Francesca Fearon sums up what she has been watching on the catwalks at this year's London Fashion Week
After a slow start, this year's London Fashion Week has started to deliver some of the buzz and raw creativity for which it is reputed.
Collections from avant gardiste Hamish Morrow and Julien Macdonald, the man who wants to be Britain's answer to Versace, began to spin that London magic at the weekend.
This season, London Fashion Week finds itself in the unusual position of launching the international show circuit.
The traditional schedule begins in mid-September in New York, then moves to London, Milan and Paris. This year the mayor of New York asked the British if they would swap dates so the American fashion industry could mark the anniversary of September 11th.
It was hard to refuse and after weeks of intense negotiations the British agreed, although there was concern among some designers that fewer media people and buyers would turn up.
"We obviously had to change dates and I felt it was absolutely the right thing to do as, at the end of the day, it is only fashion," says John Rocha, the Irish-based designer who shows on the London catwalk.
"It has been more difficult to get the models over from New York," he said, but he was pleased that "the buyers have been turning up".
Buyers from Barneys, Bergdorf Goodman and Bloomingdales, in their gratitude, made the trip across the Atlantic, and visibly perked up with the razzmatazz of Julien Macdonald, whose Vegas-style show starring Naomi Campbell produced that essential shot of adrenaline.
Brightly printed chiffon dresses revealing lots of leg, tiny suits with micro-minis, skintight leather with rivet detailing and big hair with big sunglasses were high-octane glamour.

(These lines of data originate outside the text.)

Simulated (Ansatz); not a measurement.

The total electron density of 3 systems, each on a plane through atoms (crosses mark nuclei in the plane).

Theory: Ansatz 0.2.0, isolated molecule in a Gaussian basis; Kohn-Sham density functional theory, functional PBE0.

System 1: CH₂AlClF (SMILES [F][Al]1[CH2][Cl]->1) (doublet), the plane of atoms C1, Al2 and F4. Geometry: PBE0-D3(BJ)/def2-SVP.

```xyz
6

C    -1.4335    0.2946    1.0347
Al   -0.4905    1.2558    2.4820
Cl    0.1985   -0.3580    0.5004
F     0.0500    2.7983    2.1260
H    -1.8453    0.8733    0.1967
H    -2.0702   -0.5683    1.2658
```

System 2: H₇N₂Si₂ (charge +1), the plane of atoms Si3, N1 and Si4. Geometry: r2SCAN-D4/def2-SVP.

What was also lovely to see was Macdonald reintroduce some of his famous cobweb knits, which, in his student days, he used to produce on a knitting machine in his bedsit and subsequently prompted an invitation to work at Chanel in Paris.
One of the strongest trends to emerge from the new collections so far is the shift from the teenager to clothes for the real woman. Fashion from Jasper Conran and Ashley Isham is infinitely more sophisticated and grown-up, with icons like Elizabeth Taylor, Sofia Loren and Anna Magnani coming to mind.
Conran produced jersey dresses stretched tautly across the body and curvy 1950s-style tailoring in tropical wools. Skirts were pencil-slim, dresses plunged low and sensuously at the back and georgette was swathed provocatively across the body.
Newcomer Ashley Isham has similarly set his mark at the sophisticated luxury end of fashion with a 1970s Saint Tropez look complete with turbans, sunglasses and sexy jersey dresses. The mood for sweet femininity, however, is still powerful and collections from Betty Jackson, Nicole Farhi and Elspeth Gibson mixed the softness of printed silk and embroidered chiffon with lots of cool rumpled linen tailoring in navy, white and cream.
John Rocha showed his familiar easy linen tailoring (with puffy hems on the jackets this season) and lots of winsome little dresses delicately hand-worked with cobwebbing and appliqué.
Sophia Kokosalaki similarly built on the intricacy of her slashed jersey dresses and complex scroll details of her leather lacing.
While at times we missed the rawness of designers like McQueen, London still proves to be an incubator for fresh talent.